The world’s biggest luxury-goods company said Japan was boosted by promotional activity like staging Louis Vuitton’s latest runway show there, while Europe was helped by more favorable comparisons in France after a decline in tourism a year earlier. The Paris-based company sounded a cautious note about the second half, citing “geopolitical and economic instability.”

LVMH’s report Wednesday underlined a luxury industry recovery that began in China after a multiyear slowdown caused in part by a crackdown in corruption. The company’s shares are up about 20 percent since the start of the year, as investors have welcomed the improved outlook and a €6.5 billion deal for LMVH to take full control of Christian Dior. In May, LVMH surpassed energy giant Total SA to become France’s most valuable company.
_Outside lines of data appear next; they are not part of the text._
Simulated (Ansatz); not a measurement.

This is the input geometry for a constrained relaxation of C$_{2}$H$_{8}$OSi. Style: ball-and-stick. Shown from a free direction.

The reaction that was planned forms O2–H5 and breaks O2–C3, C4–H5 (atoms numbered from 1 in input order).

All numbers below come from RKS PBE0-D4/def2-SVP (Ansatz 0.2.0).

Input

“LVMH has enjoyed an excellent first half, to which all our businesses contributed,” Chief Executive Officer Bernard Arnault said in a statement. “In an environment that remains uncertain, we approach the second half of the year with caution.”

Profit from recurring operations rose 23 percent to €3.64 billion ($4.23 billion) in the first half, LVMH said. Analysts expected €3.61 billion. Second-quarter sales rose 12 percent on an organic basis, slower than the first quarter’s 13 percent jump but above analyst predictions.

While sales gains in the second quarter were led by China, up 17 percent, Japan and Europe showed increases of 11 percent each. Luxury companies have been focusing promotional activity on a new shopping center in Tokyo.

“It’s a pretty healthy situation in Japan, particularly the local customers,” Chief Financial Officer Jean-Jacques Guiony said on a conference call.